"The goal is to get into the top 10. That is the ambition," the prime minister said.
The loans program, named the Defence Export Facility, will aim to help companies access overseas markets. Defence industry minister Christopher Pyne said the scheme could create "tens of thousands" of jobs for Australian manufacturers.
The government's push on arms sales will also see a special exports division created within the Department of Defence.
But while the new spend could mean extra jobs for some, it may mean extra roadblocks for others.
The University of Sydney's Professor Simon Rice told SBS News that dual citizens and permanent residents will be subject to increased scrutiny for certain defence positions.
Professor Rice said this was because Australia would still largely require US components, which brings with it US-mandated vetting for workers.
"It will affect a very significant number of people in the workforce. Two people turn up for a job, one's an Australian and gets the job, the other one is a dual citizen or permanent resident and they don't get the job unless they pass a security clearance," he told SBS News.
Who buys Australian arms?
The Bushmaster armoured four-wheel drive is one of Australia's best known military products, deployed by the ADF in Afghanistan and Iraq.
The vehicles have been purchased by foreign militaries around the world, including Jamaica, Japan, the UK and the Netherlands.
Chris Jenkins, CEO of Thales Australia, which makes the Bushmaster, attended Mr Turnbull's press conference on Monday and thanked the prime minister for his "unprecedented support".
Mr Pyne said Australia also exported parts for the new Joint Strike Fighter planes and life rafts for ships, but there was potential to sell many more defence products on the international market.
The lighter Hawkei vehicle, also manufactured by Thales, has been singled out in the government's strategy as a promising export prospect.
The Labor opposition suggested it would back the government's plan.
"I'm very supportive of any proposal that creates jobs, that's the starting point," senior Labor MP Anthony Albanese told ABC Radio.
He said defence industry was "important" but accused the Turnbull Government of neglecting other kinds of advanced manufacturing in the automotive and renewable energy industries.
While the two major parties support the export plan, the Greens and various charities have accused the government of trying to profit off war.
Greens leader Richard Di Natale said the announcement showed Mr Turnbull wanted Australia to become a "massive exporter of death", criticising Australia's history of selling defence products to Saudi Arabia.
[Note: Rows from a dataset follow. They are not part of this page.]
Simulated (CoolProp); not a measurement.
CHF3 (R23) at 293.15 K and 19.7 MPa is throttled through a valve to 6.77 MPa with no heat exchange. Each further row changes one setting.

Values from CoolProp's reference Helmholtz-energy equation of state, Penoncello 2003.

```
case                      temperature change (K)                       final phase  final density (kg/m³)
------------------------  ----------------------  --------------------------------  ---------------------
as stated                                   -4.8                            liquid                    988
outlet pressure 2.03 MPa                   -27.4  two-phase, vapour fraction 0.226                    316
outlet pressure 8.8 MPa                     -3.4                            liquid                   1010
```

Various charity groups have also expressed concern.
Save the Children's Australian CEO Paul Ronalds said the charity was well aware of the need to tackle the threat of terrorism, especially in the wake last week's attack on their Afghanistan office.
"But as an organisation working on the front-lines in conflict zones, we also know that an increase in the supply of arms and munitions is not the answer," Mr Ronalds said.
World Vision chief advocate Tim Costello has previously denounced the government's arms export drive as "exporting death and profiting from bloodshed".
But foreign minister Julie Bishop said Australia would base its arms export decisions on "strategic concerns". She said the country was bound by various international treaties and would negotiate sales on a "case by case" basis.
As well as expanding the Export Finance Investment Corporation's remit with the new $3.8 billion loan facility, the government will spend $80 million over four years on a grants program to support small and medium businesses who want to export, another program to help local companies build export capacity, and a focus on trade shows and long-term campaigns.
Priority markets for Australian arms include the US, Canada, the UK, New Zealand, the Middle East and the Indo-Pacific, the government said.
Trade Minister Steve Ciobo says Australia will also look at opportunities in Japan.
"What we are looking for are countries where we have got a strong human rights track record and, of course, have safeguards in place," he told the Nine Network.